Skip to content

romanpolunin/PQL

Folders and files

NameName
Last commit message
Last commit date

Latest commit

 

History

11 Commits
 
 
 
 
 
 
 
 
 
 

Repository files navigation

Pocket Query Laundromat

Overview

C#.NET dynamic expressions parser and compiler, using SQL-like expression syntax

This thing can still be useful in 2020 :)

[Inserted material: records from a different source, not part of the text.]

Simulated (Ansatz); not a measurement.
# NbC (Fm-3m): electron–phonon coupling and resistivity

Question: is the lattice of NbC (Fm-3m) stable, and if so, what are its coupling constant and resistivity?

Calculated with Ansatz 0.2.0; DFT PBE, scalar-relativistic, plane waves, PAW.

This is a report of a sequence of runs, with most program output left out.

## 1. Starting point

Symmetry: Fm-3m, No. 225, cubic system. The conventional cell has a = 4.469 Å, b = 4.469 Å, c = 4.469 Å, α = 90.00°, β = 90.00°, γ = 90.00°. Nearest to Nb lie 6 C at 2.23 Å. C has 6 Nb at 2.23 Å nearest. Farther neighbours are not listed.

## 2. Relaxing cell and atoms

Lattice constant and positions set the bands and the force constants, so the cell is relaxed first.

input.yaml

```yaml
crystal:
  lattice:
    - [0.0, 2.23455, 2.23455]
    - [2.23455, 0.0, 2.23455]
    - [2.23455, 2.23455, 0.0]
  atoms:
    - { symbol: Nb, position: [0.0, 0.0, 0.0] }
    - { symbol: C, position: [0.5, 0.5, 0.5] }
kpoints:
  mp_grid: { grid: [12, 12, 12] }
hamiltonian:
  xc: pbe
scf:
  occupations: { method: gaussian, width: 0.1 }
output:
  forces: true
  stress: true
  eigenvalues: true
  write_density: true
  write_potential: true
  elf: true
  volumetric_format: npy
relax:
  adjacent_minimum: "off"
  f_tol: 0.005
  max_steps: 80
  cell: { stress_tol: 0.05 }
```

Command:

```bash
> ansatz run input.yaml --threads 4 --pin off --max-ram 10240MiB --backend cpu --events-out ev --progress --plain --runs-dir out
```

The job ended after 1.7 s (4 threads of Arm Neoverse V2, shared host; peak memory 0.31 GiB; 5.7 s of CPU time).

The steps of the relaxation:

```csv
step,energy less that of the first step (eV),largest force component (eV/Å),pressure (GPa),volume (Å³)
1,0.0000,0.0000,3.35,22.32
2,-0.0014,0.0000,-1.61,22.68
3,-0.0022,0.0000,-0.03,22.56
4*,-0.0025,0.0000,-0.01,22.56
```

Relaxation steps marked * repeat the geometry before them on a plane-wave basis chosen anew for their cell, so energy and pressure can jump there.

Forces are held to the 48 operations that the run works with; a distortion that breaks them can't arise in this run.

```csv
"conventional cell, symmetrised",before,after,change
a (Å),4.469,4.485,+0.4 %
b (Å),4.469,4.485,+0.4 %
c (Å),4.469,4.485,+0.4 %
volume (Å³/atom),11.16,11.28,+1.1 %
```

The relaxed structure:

TODO: create a NuGet package

C#.NET in-memory SQL engine with fully featured WCF-based ADO.NET client driver

Lightweight SQL, no JOIN, GROUP BY etc. but does have ORDER BY and WHERE, INSERT/DELETE/UPDATE, and some pretty extensive support for parameterization on IDbCommand

This is just a fairly extensive exercise in server-side concurrency, memory management, and streaming over network

Uses a native allocator, and a collection class from Intel's TBB (Thread Building Blocks) library - TBB used to outperform .NET 4x ConcurrentDictionary by far when dealing with 5+ millions of objects

!LICENSE WARNING! Intel TBB used here is only free for GPL-licensed projects, so proceed with caution if you want to reuse the code which depends on it - may need to acquire a commercial license for your case.

E3 Purpose and Scope

Expressions evaluation engine (E3) can support querying, filtering and some other use cases for expressions evaluation:

  • Ad-hoc conditions, applied on arbitrary objects

    • Applications: precomputed filters, object stream processing, rule-based ACLs

    • Objects: domain data, wire data contracts, arbitrary values

  • SQL-like query processors

    • Applications: Where, Select, Update … Set, Order By, Group By, aggregates

    • Fields, input arguments, arbitrary constants and non-deterministic functions

SQL-like query processors can extend and use E3 engine at run-time to support advanced features such as various flavors of IN operator, expressions in the select statement etc. Single query may make use of multiple individual expressions, combining and evaluating them according to appropriate execution plan. E3 itself will only provide a generic execution engine, with support for:

  • Arguments of arbitrary types

  • Custom N-ary functions and atoms

  • Custom extensions for the analyzer (allowing injection of custom ExpressionTrees)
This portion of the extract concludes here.